[llvm-commits] [llvm] r141646 - in /llvm/trunk: lib/Transforms/Scalar/ScalarReplAggregates.cpp test/Transforms/ScalarRepl/vector_promote.ll
Cameron Zwarich
zwarich at apple.com
Mon Oct 10 23:10:30 PDT 2011
Author: zwarich
Date: Tue Oct 11 01:10:30 2011
New Revision: 141646
URL: http://llvm.org/viewvc/llvm-project?rev=141646&view=rev
Log:
Remove a lot of the fancy scalar replacement code for dealing with llvm-gcc's
lowering of NEON code. It provides little-to-no benefit now and only introduces
additional complexity.
Modified:
llvm/trunk/lib/Transforms/Scalar/ScalarReplAggregates.cpp
llvm/trunk/test/Transforms/ScalarRepl/vector_promote.ll
Modified: llvm/trunk/lib/Transforms/Scalar/ScalarReplAggregates.cpp
URL: http://llvm.org/viewvc/llvm-project/llvm/trunk/lib/Transforms/Scalar/ScalarReplAggregates.cpp?rev=141646&r1=141645&r2=141646&view=diff
==============================================================================
--- llvm/trunk/lib/Transforms/Scalar/ScalarReplAggregates.cpp (original)
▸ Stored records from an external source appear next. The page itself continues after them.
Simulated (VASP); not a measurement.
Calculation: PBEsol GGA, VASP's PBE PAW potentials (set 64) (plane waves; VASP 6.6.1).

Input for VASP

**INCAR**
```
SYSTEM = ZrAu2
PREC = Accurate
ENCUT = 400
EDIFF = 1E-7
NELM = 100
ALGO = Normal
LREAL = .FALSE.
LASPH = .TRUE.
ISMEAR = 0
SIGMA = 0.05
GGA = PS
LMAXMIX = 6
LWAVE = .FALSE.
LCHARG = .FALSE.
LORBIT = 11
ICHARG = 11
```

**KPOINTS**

+++ llvm/trunk/lib/Transforms/Scalar/ScalarReplAggregates.cpp Tue Oct 11 01:10:30 2011
@@ -298,8 +298,6 @@
if (ScalarKind == Unknown)
ScalarKind = Integer;
- // FIXME: It should be possible to promote the vector type up to the alloca's
- // size.
if (ScalarKind == Vector && VectorTy->getBitWidth() != AllocaSize * 8)
ScalarKind = Integer;
@@ -334,16 +332,12 @@
/// (VectorTy) so far at the offset specified by Offset (which is specified in
/// bytes).
///
-/// There are three cases we handle here:
+/// There are two cases we handle here:
/// 1) A union of vector types of the same size and potentially its elements.
/// Here we turn element accesses into insert/extract element operations.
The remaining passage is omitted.